A century ago, Centralia, Pennsylvania was a busy small town filled with shops, residents and a brisk mining business. Coal from local mines fueled its homes and its economy, and its 1,200 residents worked, played and lived as tight-knit neighbors.
Today couldn’t be more different. Centralia’s streets are abandoned. Most of its buildings are gone, and smoke wafts down graffiti-strewn highways where a prosperous town once stood. The formerly busy burg has turned into a ghost town. The cause was something that’s still happening beneath Centralia’s empty streets: a mine fire that’s been burning for over 50 years, resulting in the devastation of a community and the eviction and impoverishment of many of its residents.
Coal seam fires are nothing new, but Centralia’s is the United States’ worst and one of history’s most devastating. Before the 1962 fire, Centralia had been a mining center for over a century. Home to a rich deposit of anthracite coal, the town was incorporated after mining began in the 1850s.

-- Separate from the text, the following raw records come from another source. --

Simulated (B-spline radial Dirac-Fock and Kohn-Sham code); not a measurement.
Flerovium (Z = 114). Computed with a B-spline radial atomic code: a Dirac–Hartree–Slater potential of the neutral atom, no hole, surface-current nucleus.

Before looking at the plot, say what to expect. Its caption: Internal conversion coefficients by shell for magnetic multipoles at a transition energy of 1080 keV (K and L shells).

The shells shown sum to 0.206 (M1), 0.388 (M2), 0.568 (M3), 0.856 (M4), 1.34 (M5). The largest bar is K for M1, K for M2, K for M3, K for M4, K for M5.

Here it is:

Mining defined life in Centralia, from its rough-and-tumble residents to its seedier side. During the 1860s, the town was home to members of the Molly Maguires, a secret society that originated in Ireland and made its way to American coal mines along with Irish immigrants. In the late 1860s, the Molly Maguires are suspected to have committed a rash of violence within Centralia. As Pennsylvania historian Deryl B. Johnson notes, the Molly Maguires were implicated in everything from the murder of the town’s founder, Alexander Rae, to the death of the area’s first priest. “Some believe that the Mollies were guilty, while others claim that the Mollies were framed by owners of the mines who feared that the members of the Mollies and [other organizations] would organize the mine workers into unions," writes Johnson. Eventually, after a brutal attempt to subdue the Mollies and the execution of some of the groups’ suspected leaders in 1877, the crime wave ended.